Making America Safe for the Chi-Coms

questioned why some genius in San Francisco decided that a torch was more worthy of police protection than American citizens exercising a basic constitutional right.  Now I learn from  Marc Randazza that it was worse than I thought.  Per this Daily News article :

As she ran with the flame, Majora Carter, 41, a South Bronx environmental activist, whipped out a small Tibetan flag to condemn China’s human rights abuses in the Himalayan province.

Carter said a Chinese paramilitary squad escorting the torch pounced and turned her over to cops, who pushed her into the crowd.

“Apparently, I’m not part of the Olympic torch-bearing entourage anymore,” Carter quipped.

Now how come nobody mentioned that there was a Chinese paramilitary squad accompanying the torch?  On American soil? 

And since when do San Francisco police officers take their marching orders from the Chinese?

While some readers who show a strong preference for order over law may argue that my view of what the police should have been doing with regard to the protesters along the secret, ever-changing torch route might have been disrespectful to the “spirit” of the Olympic Games (as if the Chinese abuses in Tibet aren’t), what our cops did to Majora Carter can’t be so easily dismissed.

Majora Carter’s act of defiance cannot possibly be viewed as disruptive to the travel of the torch (that would be the torch that is more important than human beings) since she was the torch bearer.  She carried it.  She ran with it.  She went in the direction she was supposed to go.  She just took out a small Tibetan flag as she did so.  Where’s the harm?
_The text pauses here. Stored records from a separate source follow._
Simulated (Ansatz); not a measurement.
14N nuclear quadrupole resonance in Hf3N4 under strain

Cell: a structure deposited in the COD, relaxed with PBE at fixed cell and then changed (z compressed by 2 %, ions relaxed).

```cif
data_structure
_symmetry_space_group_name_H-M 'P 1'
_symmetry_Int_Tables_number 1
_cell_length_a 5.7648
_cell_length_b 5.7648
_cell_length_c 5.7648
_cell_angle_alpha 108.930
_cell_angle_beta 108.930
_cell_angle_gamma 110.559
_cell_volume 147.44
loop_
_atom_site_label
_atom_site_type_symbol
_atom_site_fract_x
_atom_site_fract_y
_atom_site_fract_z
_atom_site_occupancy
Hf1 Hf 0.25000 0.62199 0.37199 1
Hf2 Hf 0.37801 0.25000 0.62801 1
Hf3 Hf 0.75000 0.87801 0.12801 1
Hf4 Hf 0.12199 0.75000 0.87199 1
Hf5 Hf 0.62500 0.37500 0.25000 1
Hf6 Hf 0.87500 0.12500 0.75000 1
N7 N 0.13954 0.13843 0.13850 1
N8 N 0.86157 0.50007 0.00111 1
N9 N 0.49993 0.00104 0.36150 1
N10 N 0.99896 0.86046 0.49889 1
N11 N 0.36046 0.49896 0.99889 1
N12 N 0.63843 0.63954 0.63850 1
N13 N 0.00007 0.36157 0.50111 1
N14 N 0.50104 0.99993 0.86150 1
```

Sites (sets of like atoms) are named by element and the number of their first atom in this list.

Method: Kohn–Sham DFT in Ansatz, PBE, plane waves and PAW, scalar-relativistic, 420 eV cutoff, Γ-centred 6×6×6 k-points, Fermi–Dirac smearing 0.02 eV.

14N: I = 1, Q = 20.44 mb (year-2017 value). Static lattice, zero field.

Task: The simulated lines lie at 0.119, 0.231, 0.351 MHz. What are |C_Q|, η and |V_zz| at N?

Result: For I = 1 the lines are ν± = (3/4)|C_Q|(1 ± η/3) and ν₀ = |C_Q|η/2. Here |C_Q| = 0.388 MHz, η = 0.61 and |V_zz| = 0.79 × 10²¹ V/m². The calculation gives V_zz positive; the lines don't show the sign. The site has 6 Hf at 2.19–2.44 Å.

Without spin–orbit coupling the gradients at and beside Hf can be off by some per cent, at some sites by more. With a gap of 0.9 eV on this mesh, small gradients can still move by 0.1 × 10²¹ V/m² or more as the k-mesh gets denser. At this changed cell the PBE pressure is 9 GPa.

Randazza’s description (with quite vivid imagery) of the Chinese troopers, together with our very own police, abrogating Carter’s political act goes much farther than here.  But adding to the mess comes the reactions of a few other torchbearers:

Fellow torch-bearer Richard Doran, 57, a retired FDNY firefighter, called Carter’s maverick move “disgusting and appalling.”

“I think she dishonored herself and her family, and if she wanted to do that, she should’ve given up her spot to someone else,” said Doran, 57, who carried the torch wearing his Rescue 4 helmet to honor firefighters killed on 9/11.

Retired NYPD cop Jim Dolan, 64, who also carried the flame, agreed, saying, “That was not the time and place to do it. We were there to represent the best of American citizens.”

Unless I’m mistaken, the “best of American citizens” is to blindly support Chinese communist abuse in Tibet.  Since when did New York’s Finest and Bravest become a bunch of commie lovers?

Of course, they really aren’t commie lovers.  They are rule lovers.  They are lovers of Order.  They do what they are told.  There is no higher calling than to maintain order.  And that is perhaps the worst indictment of what happened here.

While we’re busily whipping out rhetoric in other quarters about how young Americans are dying to protect our freedom, situations like this smack us in the face to remind everyone that few even comprehend what freedom means.  It makes their deaths that much more tragic, and our freedom that much more tenuous.  But it sure makes us swell with pride when it said with patriotic music in the background.  I wonder if the Chinese goon squad feels the same way?